The Book: Favorite Recipes of the Nebraska Czechs (1968)
How can you not love a cookbook that devotes an entire chapter to dumplings, another to gravies and, quite rightly, prioritizes cakes and candies at the front? That it also serves as a historical record of my people, home state and the decade in which it was produced makes Favorite Recipes of the Nebraska Czechs all the more endearing to me.
I bought my copy (in its eighth printing, 1986) to expand my recipe index for koláčes (kolaches), the hallmark pastry of southeastern Nebraska—home to the Czech Capital of America, in Wilbur—and the standard by which bakers there are judged. I have my grandmother’s dough recipe (perfect!); it was new and interesting koláče fillings I was seeking.

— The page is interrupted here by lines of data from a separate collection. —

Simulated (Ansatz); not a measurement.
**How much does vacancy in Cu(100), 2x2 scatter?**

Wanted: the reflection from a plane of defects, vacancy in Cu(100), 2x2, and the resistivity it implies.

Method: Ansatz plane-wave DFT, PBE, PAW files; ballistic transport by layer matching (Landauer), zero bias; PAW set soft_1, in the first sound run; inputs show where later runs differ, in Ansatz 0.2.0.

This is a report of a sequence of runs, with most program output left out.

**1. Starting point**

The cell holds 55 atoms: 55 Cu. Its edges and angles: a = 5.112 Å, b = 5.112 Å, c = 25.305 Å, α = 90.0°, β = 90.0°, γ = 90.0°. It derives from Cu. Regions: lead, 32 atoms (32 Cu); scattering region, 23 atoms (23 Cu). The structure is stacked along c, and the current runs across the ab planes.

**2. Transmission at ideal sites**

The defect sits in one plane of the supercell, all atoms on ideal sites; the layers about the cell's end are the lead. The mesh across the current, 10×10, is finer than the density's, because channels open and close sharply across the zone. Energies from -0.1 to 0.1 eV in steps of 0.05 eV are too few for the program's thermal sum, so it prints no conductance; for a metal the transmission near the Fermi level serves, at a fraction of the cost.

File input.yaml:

On that account, I was thwarted. All of the koláče recipes simply instruct you (once you have rolled the dough into small rounds) to spoon filling—no recipe, sigh—into the center and bake.
Assumption of knowledge aside, this book is a treasury of foods from the old country—houska, an intricate braided yeast bread redolent with spices; poppy seed cakes; doughnuts of various stripes; plus a multitude of ways to use sauerkraut. Of course, reflecting time, place and culture, it also has plenty of dishes the involve beef tongue, round steak, Jell-O, cottage cheese and cabbage—though, thankfully, not all at once.
Which leads me to Page 127 and its three entrées, from the Meats section. Two feature round steak—the bane of my childhood— and the third is essentially a hamburger made with shredded potatoes. (It takes a mere 220 pages to sum up the Nebraska Czechs’ favorites but, like a good church cookbook, it is chock full of family recipes with multiples on every page.)
So, I committed to making something on this page, and a deal’s a deal. I gritted my teeth, pulled out the meat hammer and opted for Stroganoff Supreme over the Beef Parmigiana. If I were going to do this, at least it should seem Slavic.
The stroganoff, like most of the recipes in the book, was simple. After I hammered the round steak and cut it into strips, I browned the meat in butter (NOT margarine, sorry ancestors). After that, I tossed in chopped onions, canned sliced button mushrooms, salt, pepper and dry mustard. After a quick sauté came the pièce de résistance: CREAM CHEESE! A whole block of it, plus enough milk to thin the sauce. Once the cheese melts, you spoon the stroganoff over hot buttered egg noodles tossed with fresh parsley.
All in all? Not bad. It’s certainly something that could serve as inspiration for future winter dishes. Say, with a different cut of meat, fresh mushrooms, more mustard and lots of garlic. But you can’t beat cream cheese and buttered noodles.
6 Comments Add yours
Your Czech cooking and related ingredient list (did you guys eat cottage cheese and noodles growing up, too?) reminds me of the time my NYC roommate came home and I had been making cabbage and noodles, the comfort food rather than the bane of my childhood ethnic meals. She opened the door, smelled the air, and I prepared for the worst. This was less than cool (and it was Williamsburg after all), this was also smelly. I forgot the key fact, however: She was Russian and she was homesick. We ate several servings and skipped the bars that night.
We ate a lot of cottage cheese, but not with noodles as my father (despite his background) does not consider noodles to be food. Rather we had a whole lot of boiled potatoes and mushroom gravy, the food of his childhood. Nasty. We begged for pasta. And chicken. But had round steak, fried, a LOT.
Oh, and hamburger gravy, also on boiled (not even mashed!) potatoes. Bleeech.
Bane of my childhood: cube steak.
But a whole block of cream cheese? Yikes. And the results are none too pretty, sorry to say.
Mmmmmmmm…… block of cheeeeeeese…. Less than goes in cheesecake!
And how about the book cover 🙂 There are kolaches on there… and houska. And possibly a rabbit or chicken, in the front.